Sunil Jain

Senior Associate Editor, Business Standard

Thursday, September 08, 2005

More patchwork

Every time there’s a surge in oil prices, or uncertainty about supplies (such as when the US decided to invade Iraq), the Cabinet clears a plan to develop strategic reserves, to tide over a sudden blip in prices or a temporary supply shock.

Over the years, however, the strategic reserve has never got built up for want of answers to the obvious questions: who is to fund the creation of storage space and, more importantly, who will pay for the 90 days’ worth of petroleum products that are to be kept as a strategic reserve?

Till now, the view has been that the oil companies could be asked to bear this cost, but with the companies staring at a loss of Rs 40,000 crore this year if prices are not raised to market prices, this is clearly a non-option.

Indeed, since the investment plans of these companies are also going to be hit, with the resultant impact on oil self-sufficiency levels, there is little doubt that the government’s inaction on the price front has compromised the country’s energy security.

So it is a matter of relief, even from a perspective that is quite different from that of market economics, to see that the Prime Minister has belatedly promised a price revision.

Till now, the favourite argument used by the petroleum minister, Mani Shankar Aiyar, and the government’s allies on the Left was that the finance ministry (in Delhi as well as in various state capitals) was the villain of the piece as the pre-tax price of petrol is only about half of the retail price, the balance being various taxes such as excise, import duty and sales taxes; for diesel, the tax component is about 40 per cent.

These tax levels are high, and there has been a strong argument for switching from an ad valorem duty structure to a combination of ad valorem (that is, percentage of price) and specific duties (based on quantity, not price), so that the government does not get windfall gains whenever oil prices rise — at the cost of the consumer.

It would of course have made the petroleum minister’s argument more convincing if the complicated cross-subsidies in oil pricing had been made transparent, but he has not done his part of the job.

Faced with its own pressures to show adherence to fiscal deficit reduction targets, the finance ministry explains its reluctance to do the needful for the oil economy by pointing to commitments on additional expenditure, building up in five years to Rs 40,000 crore per year, because of schemes such as the rural employment guarantee programme.

It is also pertinent that tax collections from the oil sector have begun to level off. Some part of this, clearly, is due to the lower advance tax payments by oil firms (only ONGC paid this), while another reason is the lowering of duties.

The even more important reason, perhaps, is the petroleum ministry’s report that there has been a 9 per cent fall in diesel consumption in this year’s first quarter, while petrol consumption has remained static. Given how economic growth has been strong, the drop in diesel consumption is hard to believe.

What this indicates is increased adulteration of diesel with subsidised kerosene. In other words, apart from hitting the oil companies, the unchanging petroleum prices and the differences in the prices of kerosene (Rs 8.40-9.30 per litre in the four metros) and diesel (Rs 26.28-32.83 per litre) have begun hitting the exchequer as well.
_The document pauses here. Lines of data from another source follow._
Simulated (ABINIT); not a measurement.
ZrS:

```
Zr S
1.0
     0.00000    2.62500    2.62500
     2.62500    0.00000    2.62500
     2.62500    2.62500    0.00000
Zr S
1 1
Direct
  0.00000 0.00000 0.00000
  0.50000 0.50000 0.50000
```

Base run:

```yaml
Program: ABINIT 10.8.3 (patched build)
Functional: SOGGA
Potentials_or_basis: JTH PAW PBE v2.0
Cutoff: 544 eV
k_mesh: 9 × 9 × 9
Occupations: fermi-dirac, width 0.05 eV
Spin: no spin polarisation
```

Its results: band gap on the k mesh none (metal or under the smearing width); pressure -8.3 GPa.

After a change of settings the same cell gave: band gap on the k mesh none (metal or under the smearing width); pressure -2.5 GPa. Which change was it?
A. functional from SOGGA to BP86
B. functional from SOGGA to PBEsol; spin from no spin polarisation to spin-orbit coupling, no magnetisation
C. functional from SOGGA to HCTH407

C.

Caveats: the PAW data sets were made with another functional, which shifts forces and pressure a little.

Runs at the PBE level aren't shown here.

The Cabinet will probably decide this week to raise the prices of petrol and diesel, and (going by past form) will leave the price of kerosene untouched. This will solve some problems, and it will make other problems more acute.

It seems too much to expect this government to use the occasion to clean up the mess created by multiple and conflicting objectives, and by the politicians’ and bureaucrats’ reluctance to understand that markets for petroleum products in much of the world are free from messy controls, and can be made free here as well.